Kimmerly’s paintings are highly layered compositions of almost tactile materiality that straddle the line between figuration and abstraction. He skillfully renders realistic faces, figures and foliage, intertwining distinct images to drive connection and conversation between them, then abstracts them with sweeping strokes of paint. These broad horizontal bands indicate a sense of temporality and motion, allowing the viewer to feel the distance between how things are assembled and how you interpret them.
In many of the new paintings, Kimmerly’s usual cool blue palette is suffused with flesh tones of beiges and pinks, instilling these paintings with a sense of intimacy. In Proximity, peachy hues intermingle with grayish blues as we experience the warmth of physical touch and togetherness against the cool air of distance. In Traces, an arresting shade of deep blue washes over the canvas with sparks of red in its midst, an intensified extension of these contrasting temperatures and complementary emotions. In Kimmerly’s work, components of dichotomies find themselves in one another: warmth in coolness, abstraction in figuration, togetherness in distance.
Kimmerly deftly creates emotional content without naming a specific emotion. Each work is a literal and figurative palimpsest of interactions: emotional attachments and disengagements, foregrounded figures in conversation or conflict. In Through the Fingertips, a denser midline of close-up communication falls between natural imagery on top and bottom, creating an intimate moment amidst distance and open space. The liminality between togetherness and separation is again clear as these two states are interwoven.

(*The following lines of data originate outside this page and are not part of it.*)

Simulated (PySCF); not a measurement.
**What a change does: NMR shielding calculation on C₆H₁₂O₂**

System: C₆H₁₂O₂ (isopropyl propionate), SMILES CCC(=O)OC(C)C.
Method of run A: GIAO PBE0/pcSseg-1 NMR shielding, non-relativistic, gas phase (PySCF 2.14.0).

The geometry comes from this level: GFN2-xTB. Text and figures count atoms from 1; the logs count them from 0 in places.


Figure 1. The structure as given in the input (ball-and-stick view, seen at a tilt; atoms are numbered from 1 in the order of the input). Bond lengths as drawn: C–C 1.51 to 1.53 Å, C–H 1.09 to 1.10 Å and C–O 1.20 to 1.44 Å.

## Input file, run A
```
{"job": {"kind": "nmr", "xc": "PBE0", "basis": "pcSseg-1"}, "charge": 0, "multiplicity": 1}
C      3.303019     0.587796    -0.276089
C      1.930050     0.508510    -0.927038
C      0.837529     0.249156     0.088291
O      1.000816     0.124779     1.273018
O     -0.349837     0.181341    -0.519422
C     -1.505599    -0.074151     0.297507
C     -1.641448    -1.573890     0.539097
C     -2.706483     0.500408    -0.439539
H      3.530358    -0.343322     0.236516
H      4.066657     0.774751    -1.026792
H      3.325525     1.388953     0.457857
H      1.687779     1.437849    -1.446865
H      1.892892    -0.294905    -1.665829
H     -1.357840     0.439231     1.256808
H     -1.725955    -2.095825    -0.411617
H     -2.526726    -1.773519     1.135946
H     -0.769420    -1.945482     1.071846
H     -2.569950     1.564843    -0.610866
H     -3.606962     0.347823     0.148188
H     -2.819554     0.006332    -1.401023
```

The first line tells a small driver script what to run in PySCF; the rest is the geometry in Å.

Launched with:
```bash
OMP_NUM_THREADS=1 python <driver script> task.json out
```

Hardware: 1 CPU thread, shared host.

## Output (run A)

In creating the work for this show, Kimmerly often returned to one chance encounter in what he refers to as a “classic,” almost cliché story: an older woman approaches him for help navigating a busy city block. The two begin talking and he listens to her, hears about her life, and as he leaves her a bit later, he is struck with how internal our focus can be; how fast we can move; how estranged we can be to those standing right next to us. Dear Stranger is an homage to these tender moments, when we lift our heads and embrace this openness, reinvigorating the sense of beauty and motion and liveliness all around us.
Ian Kimmerly was born in Northport, Michigan, in 1980. He earned his BFA from the University of Michigan in 2002 and his MFA from the University of Arizona in 2005. He has exhibited both internationally and nationally, including at the DeYoung Open Exhibition and the Richmond Art Center, and has been the recipient of numerous awards and fellowships. This will be his third solo show at the Dolby Chadwick Gallery.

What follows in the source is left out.